I approach it this way, homeschooling through high school has to be broken down
Am I qualified to teach high school?
My immediate response is well, I mastered it so yes. I am educated and I found NO material too difficult for me to handle through high school. But it's more complex than that for many and I understand. Typically as a junior, students can begin to take courses at SWIC for example. MANY hs'ers do. They take Geometry, English, Writing, Algebra. This is dual enrollment. I think this is brilliant and is in my top 5 reasons to Homeschool Through High School. If you
have a serious student and your concerns are offering a challenging program this is the answer. This will prepare them well. As for the lower classes 9th and 10th grade, they really are not that challenging.
This comes down to one question. Do you have a protege,an athlete or a kid who enjoys sports? If you have a protege on your hands - well you have to really think about keeping them at home and what that means for their potential. Let's face it though as much as dad's wish they were raising the next Tiger Woods, or Tim Tebow they probably aren't. More likely you have one of the other two. An athlete is one who has always been focused on fitness, active, and capable of playing many sports well. A kid who just enjoys sports probably has a favorite one or two and may be very passionate about them.
In either of these three possibilities, the homeschool community will not likely offer a serious program. So, like every other aspect of homeschooling it us up to the parents to locate the resources and make the commitment to give the child what they need. If a child is gifted at a particular sport the possibility of playing in the school system exists but it is leg work, and red tape. Not worth it to me. Intramural sports are available when they enroll in junior college and
frankly the level of play is greater. Walk on tryouts are available and a talented athlete will find a place.
Most kids enjoy local sports clubs, community leagues, YMCA, and when they are in high school if they are good enough they can often play in adult leagues as early as 14. Their skills will increase exponentially in this arena if you can handle them playing with the big dogs.
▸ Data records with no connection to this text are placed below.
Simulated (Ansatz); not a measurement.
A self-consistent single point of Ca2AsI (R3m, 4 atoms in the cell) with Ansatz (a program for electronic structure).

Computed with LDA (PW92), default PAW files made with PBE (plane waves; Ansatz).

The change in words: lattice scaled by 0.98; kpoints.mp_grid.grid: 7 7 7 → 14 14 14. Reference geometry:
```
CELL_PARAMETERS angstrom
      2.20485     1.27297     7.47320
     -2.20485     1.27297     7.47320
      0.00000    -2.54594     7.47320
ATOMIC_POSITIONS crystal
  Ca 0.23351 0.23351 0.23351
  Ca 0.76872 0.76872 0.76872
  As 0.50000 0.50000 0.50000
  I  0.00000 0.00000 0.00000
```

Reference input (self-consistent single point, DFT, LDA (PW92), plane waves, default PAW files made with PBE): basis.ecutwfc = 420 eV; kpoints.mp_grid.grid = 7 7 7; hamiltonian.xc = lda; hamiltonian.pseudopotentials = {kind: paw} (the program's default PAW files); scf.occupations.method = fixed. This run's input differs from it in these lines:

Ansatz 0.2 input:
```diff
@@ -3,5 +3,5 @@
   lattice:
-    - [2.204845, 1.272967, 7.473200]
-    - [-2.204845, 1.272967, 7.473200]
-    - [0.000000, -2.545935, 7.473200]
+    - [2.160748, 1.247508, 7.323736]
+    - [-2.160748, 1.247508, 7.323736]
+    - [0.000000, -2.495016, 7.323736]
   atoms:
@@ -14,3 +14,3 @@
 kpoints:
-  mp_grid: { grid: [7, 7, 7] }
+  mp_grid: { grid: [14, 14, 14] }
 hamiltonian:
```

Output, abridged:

I think sometimes parents want their child to have the same experience of athletics and competition they had in high school. Team spirit, homecoming, yearbooks, parents tailgating, the t-shirt that has your kids number on it, parent booster club and all. Nothing wrong with that. Homeschooling through high school will not afford you those experiences. If participating in sports in high school is a deal breaker then it just is and no one can make that call but
every family for themselves.
For me, I want to give them a different experience. Popularity was not a goal. Success in a small pond will not be the highlight of their life. No "Glory Days". Character development, faith preparation, life preparation, learning about who they are and what God calls them to be, is the point of these very formative, pre-launch years. And I have to tell you the absolute nonsense, the serious pitfalls to their development, their morality, their path are too frequent and too deep to make it worth it for us. Having said that of course plenty of kids navigate public school and enjoy it. It is simply not something that is on the table in our family - none of the kids ever wanted it.
Tough one and this is tough love. Kids who get up to catch a bus don't do it anymore happily than our kids being dragged out of bed. My husband has to force himself to get out of bed on time, as do I. Why do we get up? Because we have to. If the kids aren't getting up it's because they don't really have to, do they?
I think a mom on a warpath at 8 am, ought to be much more intimidating than a large yellow bus driving by our house. They need to get up because they HAVE TO, and if they don't obey the rules in the house, they need to feel some consequences that will motivate them.
It's all on mom to run the day, or the day will run over you and so will the kids. Homeschooling moms need to be lionesses not noodles. Loving but fierce, and not to be trifled with :)
There are tons of ideas for getting them up - better & earlier bedtimes, privilege ladders, closing the kitchen, losing privileges, extra chores, getting up earlier and earlier. The method isn't the issue it's the consistency, and mom's discipline - it always is. I know, because I struggle with this like everyone else.
Lastly Social Networking and Community Action?
This is the easiest. There is so much for youth to do and I have yet to have an
organization not be thrilled to have my homeschooler as a volunteer. The key here is finding what the young person is passionate about and then seeking out opportunities for them to work in that area. Not to harp on this theme but again, mom ends up doing the legwork and finding the opportunities.
High school can give the kids all the opportunities we discussed - challenging classes, sports, and social outlets in some form or another, no doubt. It's like a microwave dinner. All the components are there to make a meal and if it's all you have time for or what is going to get the job done, it will suffice. If however you want to seek out the best and brightest choices for your
child as an individual, if you want to create an education that is specific to your child's needs, if you want it without artificial this and that, fillers, and generally stuff that's not good for you...then strap on the apron mom and get cookin'. Home cooked meals are the best right? Home cooked, not half baked, homeschooling through high school is best too.